SUPREME COURT OF THE UNITED STATES


No. 00—1250

US AIRWAYS, INC., PETITIONER v.
ROBERT BARNETT

ON WRIT OF CERTIORARI TO THE UNITED STATES COURT OF APPEALS FOR THE NINTH CIRCUIT

[April 29, 2002]

Justice O’Connor, concurring.

I agree with portions of the opinion of the Court, but I find problematic the Court’s test for determining whether the fact that a job reassignment violates a seniority system makes the reassignment an unreasonable accommodation under the Americans with Disabilities Act of 1990 (ADA or Act), 42 U.S.C. § 12101 et seq. (1994 ed. and Supp. V). Although a seniority system plays an important role in the workplace, for the reasons I explain below, I would prefer to say that the effect of a seniority system on the reasonableness of a reassignment as an accommodation for purposes of the ADA depends on whether the seniority system is legally enforceable. “Were it possible for me to adhere to [this belief] in my vote, and for the Court at the same time to [adopt a majority rule],” I would do so. Screws v. United States, 325 U.S. 91, 134 (1945) (Rutledge, J., concurring in result). “The Court, however, is divided in opinion,” ibid., and if each member voted consistently with his or her beliefs, we would not agree on a resolution of the question presented in this case. Yet “[s]talemate should not prevail,” ibid., particularly in a case in which we are merely interpreting a statute. Accordingly, in order that the Court may adopt a rule, and because I believe the Court’s rule will often lead to the same outcome as the one I would have adopted, I join the Court’s opinion despite my concerns. Cf. Bragdon v. Abbott, 524 U.S. 624, 655—656 (1998) (Stevens, J., joined by Breyer, J., con-curring); Olmstead v. L. C., 527 U.S. 581, 607—608
(1999) (Stevens, J., concurring in part and concurring in judgment).

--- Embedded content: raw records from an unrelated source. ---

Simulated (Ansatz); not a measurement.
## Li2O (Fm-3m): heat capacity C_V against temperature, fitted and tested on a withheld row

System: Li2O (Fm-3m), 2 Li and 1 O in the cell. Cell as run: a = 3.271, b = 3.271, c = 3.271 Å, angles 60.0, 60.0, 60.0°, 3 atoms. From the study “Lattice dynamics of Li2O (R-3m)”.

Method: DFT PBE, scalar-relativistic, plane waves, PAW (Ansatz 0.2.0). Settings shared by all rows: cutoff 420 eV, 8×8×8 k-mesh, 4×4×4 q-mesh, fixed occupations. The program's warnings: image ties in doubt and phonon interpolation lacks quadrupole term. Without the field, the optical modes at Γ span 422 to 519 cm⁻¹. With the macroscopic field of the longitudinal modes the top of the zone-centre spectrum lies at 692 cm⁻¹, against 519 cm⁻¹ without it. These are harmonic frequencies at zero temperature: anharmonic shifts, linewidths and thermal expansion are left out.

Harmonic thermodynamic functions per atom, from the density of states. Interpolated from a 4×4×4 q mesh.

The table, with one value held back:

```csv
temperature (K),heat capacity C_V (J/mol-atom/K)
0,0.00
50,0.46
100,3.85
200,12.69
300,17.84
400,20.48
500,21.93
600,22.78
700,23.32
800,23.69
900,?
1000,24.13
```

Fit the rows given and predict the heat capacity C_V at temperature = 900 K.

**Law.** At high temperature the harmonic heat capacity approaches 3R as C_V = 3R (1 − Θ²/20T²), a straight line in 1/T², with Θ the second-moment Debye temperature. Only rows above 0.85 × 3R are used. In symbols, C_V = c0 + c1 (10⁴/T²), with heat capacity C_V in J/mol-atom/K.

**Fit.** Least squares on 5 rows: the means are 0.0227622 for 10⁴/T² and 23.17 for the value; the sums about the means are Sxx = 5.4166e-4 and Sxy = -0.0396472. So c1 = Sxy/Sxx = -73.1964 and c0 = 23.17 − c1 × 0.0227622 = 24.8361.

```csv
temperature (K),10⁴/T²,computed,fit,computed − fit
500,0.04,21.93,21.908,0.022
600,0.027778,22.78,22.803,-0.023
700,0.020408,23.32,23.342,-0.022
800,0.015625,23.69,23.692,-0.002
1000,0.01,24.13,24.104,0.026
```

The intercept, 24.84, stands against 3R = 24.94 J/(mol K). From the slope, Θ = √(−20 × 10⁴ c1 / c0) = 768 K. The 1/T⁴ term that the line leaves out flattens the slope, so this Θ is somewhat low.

The ADA specifically lists “reassignment to a vacant position” as one example of a “reasonable accommodation.” 42 U.S.C. § 12111(9)(B) (1994 ed.). In deciding whether an otherwise reasonable accommodation involving a reassignment is unreasonable because it would require an exception to a seniority system, I think the relevant issue is whether the seniority system prevents the position in question from being vacant. The word “vacant” means “not filled or occupied by an incumbent [or] possessor.” Webster’s Third New International Dictionary 2527 (1976). In the context of a workplace, a vacant position is a position in which no employee currently works and to which no individual has a legal entitlement. For example, in a workplace without a seniority system, when an employee ceases working for the employer, the employee’s former position is vacant until a replacement is hired. Even if the replacement does not start work immediately, once the replacement enters into a contractual agreement with the employer, the position is no longer vacant because it has a “possessor.” In contrast, when an employee ceases working in a workplace with a legally enforceable seniority system, the employee’s former position does not become vacant if the seniority system entitles another employee to it. Instead, the employee entitled to the position under the seniority system immediately becomes the new “possessor” of that position. In a workplace with an unenforceable seniority policy, however, an employee expecting assignment to a position under the seniority policy would not have any type of contractual right to the position and so could not be said to be its “possessor.” The position therefore would become vacant.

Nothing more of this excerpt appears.